For "plain old data" types where consumers just want to access the object's fields I'll leave everything public, possibly adding a #[non_exhaustive] attribute if I want to add fields later on.
For objects with business logic I might expose getter functions to let the caller inspect something (e.g. fn people(&self) -> &[Person]), but I will rarely give them a mutable reference (&mut [Person]). Outside of very specialised circumstances where you need tight control over what value a field is set to (mainly safety and logic invariants) will never expose setters.
I believe the thinking of "I'll put this field behind a getter and setter so I can change it later" is flawed... In the vast majority of cases (I can probably count the number of exceptions I've seen on one hand), you'll:
never change the field
Never do any processing inside the setter, or
Restructure your type so much that the original getter/setter signatures are now incompatible with how you want to do things (e.g. the getter previously returned a reference, but now you've deleted the field and constructing a new owned instance on each access).

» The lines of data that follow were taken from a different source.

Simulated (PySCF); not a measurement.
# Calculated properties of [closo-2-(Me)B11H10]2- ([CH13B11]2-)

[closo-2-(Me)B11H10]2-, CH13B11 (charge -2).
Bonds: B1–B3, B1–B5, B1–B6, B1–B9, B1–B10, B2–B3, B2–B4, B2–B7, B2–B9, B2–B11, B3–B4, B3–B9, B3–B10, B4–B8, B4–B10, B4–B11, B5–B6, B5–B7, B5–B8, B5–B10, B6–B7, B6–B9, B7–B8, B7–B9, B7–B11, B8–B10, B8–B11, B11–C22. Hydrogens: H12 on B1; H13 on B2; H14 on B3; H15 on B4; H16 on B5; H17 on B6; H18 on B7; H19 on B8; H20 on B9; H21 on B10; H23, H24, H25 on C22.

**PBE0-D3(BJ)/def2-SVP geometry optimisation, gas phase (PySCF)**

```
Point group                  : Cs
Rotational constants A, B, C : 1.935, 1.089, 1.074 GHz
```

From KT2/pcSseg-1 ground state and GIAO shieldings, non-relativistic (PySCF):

So you haven't gained anything in backwards compatibility, encapsulation or readability.
How are they problematic (outside the various API issues discussed here) and how problematic are they for just internal use within a crate? (and/or is this an instance where inlining could help?)
I'm currently looking at using intermediary structs with &dyn SomeGetters trait fields. I'm trying to avoid making overly customized data structs for needing to do a hundred-ish of reads of about a dozen (or more) f64 fields from any of a variety of sizes of struct. Plus a couple of the variables to get have a complex enough calculation that having the option to build some memoization in the final getters might be beneficial.
The option I'm trying to beat is using a HashMap: Something that can read all values just once to build, can request only the needed values at construction, and it is fully memoized! But it's heap allocated...
They are problematic for the borrow checker. The getters/setters borrow all of self, all fields at once. There's no way to explain to the borrow checker that the getter/setter operates on only a single field. So any use of any field locks the whole object. This very often becomes limiting, because you can't do, e.g. obj.set_field2(obj.get_field1()), but you could obj.field2 = obj.field1.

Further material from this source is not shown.